Predicting the Next Hot City

by Ken DeLeon | Founder

While a rising tide will lift all boats, in real estate these boats (or neighborhoods) will not all rise at the same velocity.

Though there are some mega-trends driving the housing market in Silicon Valley, there are also micro-trends and dynamics that come into play with the cities relative to each other.

The status of which city is the hottest and most frenzied in Silicon Valley changes according to a push-pull dynamic, and the defining quality of a good buyer’s agent is to spot the next hot city before the market does. In this article, I will discuss how the interrelationship between cities works, illustrated with a current example, and I will also predict the next city buyers will focus upon and how property values will rapidly rise.

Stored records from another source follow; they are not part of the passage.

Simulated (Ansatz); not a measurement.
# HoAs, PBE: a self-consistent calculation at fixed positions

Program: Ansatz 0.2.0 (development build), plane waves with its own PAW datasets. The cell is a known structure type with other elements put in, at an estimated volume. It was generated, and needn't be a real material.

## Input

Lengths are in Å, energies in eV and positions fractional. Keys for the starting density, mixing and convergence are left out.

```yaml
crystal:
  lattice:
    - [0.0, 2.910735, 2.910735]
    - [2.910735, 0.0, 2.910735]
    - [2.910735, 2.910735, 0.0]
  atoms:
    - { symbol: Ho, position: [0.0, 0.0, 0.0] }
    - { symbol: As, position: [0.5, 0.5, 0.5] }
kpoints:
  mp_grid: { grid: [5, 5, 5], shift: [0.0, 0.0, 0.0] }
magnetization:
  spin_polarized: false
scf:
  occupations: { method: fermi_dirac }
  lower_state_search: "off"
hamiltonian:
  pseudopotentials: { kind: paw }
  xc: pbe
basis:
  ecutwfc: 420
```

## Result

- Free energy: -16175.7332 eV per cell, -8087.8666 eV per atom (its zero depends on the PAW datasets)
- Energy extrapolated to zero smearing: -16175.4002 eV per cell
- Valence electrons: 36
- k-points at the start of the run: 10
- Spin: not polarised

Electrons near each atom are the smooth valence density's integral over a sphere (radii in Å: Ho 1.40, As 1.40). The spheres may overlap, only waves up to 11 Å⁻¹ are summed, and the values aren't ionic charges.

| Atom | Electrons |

As the only top agent who works exclusively with buyers, and with over $1 billion in recent sales with these buyers alone, I have gained insight into buyers’ goals and preferences. I have observed that buyers will often consider several cities in their search. For example, buyers who are drawn to Palo Alto will often be attracted to Los Altos, Menlo Park, or Mountain View as well. Therefore, the pricing dynamics of each of these cities will impact one other.

In 2016, almost all cities fared better than Palo Alto. With all of the uncertainty of the election, the housing market did not do well, but in descending order Mountain View, Menlo Park, and Los Altos all appreciated, whereas Palo Alto dropped by 2.3 percent from the year earlier on a price-per-square-foot basis (all statistics in this article come from the MLS). Thankfully, 2017 was a much stronger year with all cities appreciating, but the appreciation was not evenly distributed. From January to August, Palo Alto only appreciated by four percent, versus Mountain View which rose by 10 percent, with Los Altos and Menlo Park also rising more than Palo Alto.

By September of 2017, the upward movement of prices in Mountain View (up over 16 percent since 2015) and other cities versus Palo Alto’s 1.7 percent appreciation over the same timeframe made Palo Alto a relative bargain. This discrepancy pulled buyers back from Mountain View and Los Altos to Palo Alto. Since September, Palo Alto has become the region’s hottest market with the price per square foot jumping from $1,565 when averaged from January to August, to $1,797 per square foot for sales between September and December, leading to an increase of 14.8 percent just in the last few months. Palo Alto still has strong momentum, with one of our South Palo Alto listings selling for more than a million dollars above list price at over $2,300 per square foot!

Dissecting and analyzing the past is interesting, but prognosticating the future is much more insightful and valuable. So, what city will become the latest value play and soon see a push-up in pricing? I predict that this will be Menlo Park.

As recently as 2012, the gap between Menlo Park and Mountain View on a price-per-square-foot basis was 10 percent, and now that gap has narrowed to 1.7 percent. With this latest surge in Palo Alto pricing, plus the past strong appreciation of Mountain View and Los Altos, buyers will soon be pulled to the great values, good schools, and high quality of life Menlo Park offers.

While all of these cities have excellent fundamentals for long-term appreciation, getting into the next hot city before others do can save you hundreds of thousands of dollars. You will want to work with a skilled and insightful buyer’s agent who has the expertise and acumen in economics to properly predict market appreciation.